You, also, are wrong. Of course it is correct that it will never exceed 1, and also that it will never exceed 3, but that is not the meaning of the assertion that the infinite expansion equals 1. If it were, then it would also be equal to 3. What is essential is that 1 is the smallest number that the finite truncations will never exceed.

And you are wrong that you learned how to find the limit of an infinite sum. What is taught is how to find the limit of the sequence of finite sums, not the limit of an infinite sum.

And you must have meant, NOT that he was "referring to sequences with positive sums", but to sequences with positive terms.

You wrote that "the fact that you can take the sum as close as you want to 1 does not mean it is equal to 1". You're very confused: you can take the sum of the finite truncations as close as you want to 1, but no one said those are "equal to 1". It is the infinite sum, not the infinitely many finite sums, that were asserted to be equal to 1.

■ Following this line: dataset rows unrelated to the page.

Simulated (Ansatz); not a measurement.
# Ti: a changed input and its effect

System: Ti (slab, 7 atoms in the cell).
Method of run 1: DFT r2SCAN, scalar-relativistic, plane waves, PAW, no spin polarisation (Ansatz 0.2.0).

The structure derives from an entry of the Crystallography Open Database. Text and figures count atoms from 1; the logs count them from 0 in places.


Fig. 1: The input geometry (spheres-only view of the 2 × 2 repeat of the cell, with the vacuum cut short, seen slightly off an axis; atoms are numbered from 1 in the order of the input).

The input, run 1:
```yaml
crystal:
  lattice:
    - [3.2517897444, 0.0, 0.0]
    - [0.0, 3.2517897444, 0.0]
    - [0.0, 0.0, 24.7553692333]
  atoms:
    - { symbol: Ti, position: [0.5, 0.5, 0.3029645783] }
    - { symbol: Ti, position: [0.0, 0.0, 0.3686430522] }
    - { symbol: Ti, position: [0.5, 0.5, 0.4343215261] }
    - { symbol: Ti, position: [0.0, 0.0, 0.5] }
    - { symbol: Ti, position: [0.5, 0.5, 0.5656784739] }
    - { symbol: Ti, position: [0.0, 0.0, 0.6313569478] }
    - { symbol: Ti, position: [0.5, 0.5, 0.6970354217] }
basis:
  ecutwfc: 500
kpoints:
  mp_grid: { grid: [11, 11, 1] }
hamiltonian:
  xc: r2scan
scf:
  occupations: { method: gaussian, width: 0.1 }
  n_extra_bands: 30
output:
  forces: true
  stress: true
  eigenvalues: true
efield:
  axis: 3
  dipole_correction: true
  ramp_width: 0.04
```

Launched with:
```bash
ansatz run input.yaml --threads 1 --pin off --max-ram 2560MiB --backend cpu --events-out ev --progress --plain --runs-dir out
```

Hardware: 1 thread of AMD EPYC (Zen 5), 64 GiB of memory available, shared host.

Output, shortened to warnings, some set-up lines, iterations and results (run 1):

Your points are very childish. If you need help in math, you could ask me or some other professional for such help. Michael Hardy 02:09, 18 October 2005 (UTC)

Your logic is 'impeccable': would it really equal 3? You appear to be very confused. It cannot equal whatever you like. It will never equal, nor exceed 1 - that is the assertion. I am talking about the "limit of an infinite sum", not "limit of the sequence of finite sums". The formula he quoted is used in determining whether an infinite sum has an upper bound. There is no assertion that it is equal to this upper bound. Your assertion is plain wrong: there is a very easy way to check yourself - start adding up the terms and I can gaurantee you, you will always have a sum that is less than 1. Please don't tell me you are dealing with a finite sum because then your assertion that the infinite sum is 1 is absolute nonsense! You may be confusing yourself with the fact that the terms are getting closer and closer to zero (Cauchy sequence). This does not mean that any term will ever be zero. — Preceding unsigned comment added by 68.238.97.2 (talk • contribs) 10:49, 18 October 2005 (UTC)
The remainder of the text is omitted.